Two Texas lawmakers wrote President Obama this week to oppose a possible plan to use Fort Hood military base to house unaccompanied minors who illegally crossed into the U.S. from Mexico.
Republican congressmen John Carter and Roger Williams, whose districts both include parts of the sprawling military base, say they wrote the letter after learning the Pentagon has assigned a team to assess the possibility of using it and other bases to house young immigrants.
“We strongly urge your Administration not to house illegal immigrants on any military base,” read the letter, dated Dec. 16. “Furthermore, your Administration should commit to securing the border and focus your efforts on reuniting these children with their families in their native countries.”
Fort Hood, a 215,000-acre base that lies halfway between Austin and Waco, is home to around 50,000 military and civilian personnel. Carter said using it to shelter illegal immigrants is “outrageous.”
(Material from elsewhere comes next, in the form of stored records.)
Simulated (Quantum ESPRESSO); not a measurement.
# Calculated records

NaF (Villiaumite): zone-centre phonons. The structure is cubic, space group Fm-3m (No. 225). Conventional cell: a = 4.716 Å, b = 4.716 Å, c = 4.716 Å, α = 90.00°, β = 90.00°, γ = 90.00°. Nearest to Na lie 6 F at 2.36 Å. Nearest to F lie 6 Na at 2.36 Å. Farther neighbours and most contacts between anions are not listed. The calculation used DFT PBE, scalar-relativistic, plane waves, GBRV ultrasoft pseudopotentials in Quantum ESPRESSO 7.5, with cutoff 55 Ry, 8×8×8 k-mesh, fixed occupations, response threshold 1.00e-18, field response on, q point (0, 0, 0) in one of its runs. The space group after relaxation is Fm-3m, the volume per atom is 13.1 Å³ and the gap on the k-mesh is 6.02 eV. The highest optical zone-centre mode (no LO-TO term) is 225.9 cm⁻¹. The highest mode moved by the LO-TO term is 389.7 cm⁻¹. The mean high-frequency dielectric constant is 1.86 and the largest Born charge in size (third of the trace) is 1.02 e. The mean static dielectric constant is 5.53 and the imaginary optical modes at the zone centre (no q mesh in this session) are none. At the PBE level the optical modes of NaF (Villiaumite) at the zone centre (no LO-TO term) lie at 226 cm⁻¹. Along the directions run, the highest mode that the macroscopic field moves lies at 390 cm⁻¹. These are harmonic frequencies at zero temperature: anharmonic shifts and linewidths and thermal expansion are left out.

“It is outrageous that this administration would even consider using our military installations to shelter illegal immigrants who have crossed our southern border,” Carter said. “President Obama needs to enforce our immigration laws and secure our border, not undermine our military at a time when our country is facing increased threats from radical Islamic terrorists.
Last year, amid a surge of unaccompanied children streaming in from Central America, the Pentagon began housing thousands of unaccompanied illegal immigrant children at Joint Base San Antonio-Lackland, in Texas, Naval Base Ventura County, in California, and at Fort Sill, in Oklahoma.
More than 10,000 unaccompanied minor children have streamed into the United States over the Mexican border since October 1, the result of unchecked corruption and gang violence in their Central American homelands, and an effort by Mexican drug cartels to diversify into the very lucrative migrant smuggling business.
The Department of Health and Human Service's Office of Refugee Relocation is required to take control of unaccompanied children once they enter the U.S., and the agency is once again being stretched to the limit by a surge that has reached an estimated 10,000 since October.
In a statement, Fort Hood spokesman Tony Rheinlander said it isn’t even up to the Pentagon whether or not the base is used.
“In accordance with the Department of Defense’s approval of a Health and Human Services request for assistance, representatives from HHS are conducting an ongoing assessment of Fort Hood to determine if our installation is suitable for them to temporarily provide shelter for unaccompanied children under their care,” he said. “HHS will make the final determination if they will use Fort Hood for unaccompanied children operations.”
In an interview with Fox News Channel’s Sean Hannity, Williams said Fort Hood "is a military base, not a daycare center," and raised safety concerns of children being on a military base that includes gun ranges. But in the letter to Obama, both lawmakers implied that the real problem is that housing the children is simply not the purpose of Fort Hood or other military bases.
As Members of Congress who represent Fort Hood, one of the largest military installations in the United States, we ask you to reaffirm that our military installations exist to project power around the world and to serve our men and women in uniform and their families – not house illegal immigrants,” they wrote.
“In addition, we ask that (Homeland Security) Secretary Jeh Johnson and (HHS) Secretary Sylvia Burwell meet with us before any action is taken to use Fort Hood as a housing unit for illegal aliens.
Rheinlander said the Department of Defense and HHS will continue to keep local and congressional officials informed throughout this assessment ad selection process.